George Strait has a challenge for his fans. On Twitter, the veteran country singer had fun with his fans by offering them the chance to decode his tweet. In the (not very) cryptic tweet, Strait included two emojis: a telephone and a fireman. In the replies, Strait’s fans had few problems deciphering the message.
George Strait’s fans realized he was referring to his 1985 hit song, “The Fireman.” Mack Vickery and Wayne Kemp wrote the song, and Strait released it as the third and final single from his album Does Fort Worth Ever Cross Your Mind.
“Hey, they call me the fireman, that’s my name
Makin’ my rounds all over town
Puttin’ out old flames
Hey, well, everybody’d like to have what I’ve got
I can cool ’em down when they’re smolderin’ hot
I’m the fireman, that’s my name”
The Story Behind George Strait’s ‘The Fireman’
At the time of its release, the song reached No. 5 on the country music chart in the United States. In Canada, it hit peaked at the No. 10 spot. In the song, a narrator acts like a man with a charm that can calm down an angry woman. The narrator goes after women who have just been in fights with their significant other or have recently experienced a breakup.

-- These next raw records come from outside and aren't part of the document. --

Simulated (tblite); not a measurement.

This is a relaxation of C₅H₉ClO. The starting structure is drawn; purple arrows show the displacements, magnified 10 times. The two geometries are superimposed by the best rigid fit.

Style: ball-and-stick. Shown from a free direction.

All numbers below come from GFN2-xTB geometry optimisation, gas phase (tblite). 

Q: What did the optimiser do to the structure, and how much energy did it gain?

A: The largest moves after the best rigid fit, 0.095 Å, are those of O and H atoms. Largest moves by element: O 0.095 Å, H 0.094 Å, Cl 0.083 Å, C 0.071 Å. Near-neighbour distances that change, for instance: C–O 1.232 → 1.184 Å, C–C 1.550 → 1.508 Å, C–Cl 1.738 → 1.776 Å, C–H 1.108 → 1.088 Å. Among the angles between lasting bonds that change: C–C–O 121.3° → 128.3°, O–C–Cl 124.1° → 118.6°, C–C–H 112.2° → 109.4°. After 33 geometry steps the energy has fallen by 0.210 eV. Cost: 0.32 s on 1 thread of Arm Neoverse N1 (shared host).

The narrator then heads over to his friend’s place to “cool off” the friend’s woman with “a little mouth to mouth.” According to Kevin John Coyne of Country Universe, he gave the song a B- grade, calling it “more cocky than clever.” He also added that “the strained metaphor that gives structure to the song errs too far on the side of ridiculous.”
While the song may not be one of George Strait’s best, the album, Does Fort Worth Ever Cross Your Mind became a considerable success. As Strait’s fourth studio album, the RIAA certified it platinum when it sold one million copies in the U.S.
The album also produced the title track, “The Cowboy Rides Away,” which is one of his most well-known songs to date. It peaked at number 5 on the United States Billboard “Hot Country Singles” chart and at No. 3 on the RPM Country Tracks chart in Canada. It’s also the song Strait uses when he closes out his performances.
It was also the last song George Strait sang at his last concert on June 7, 2014, at AT&T Stadium in Arlington, where 104,000 Strait fans sang along.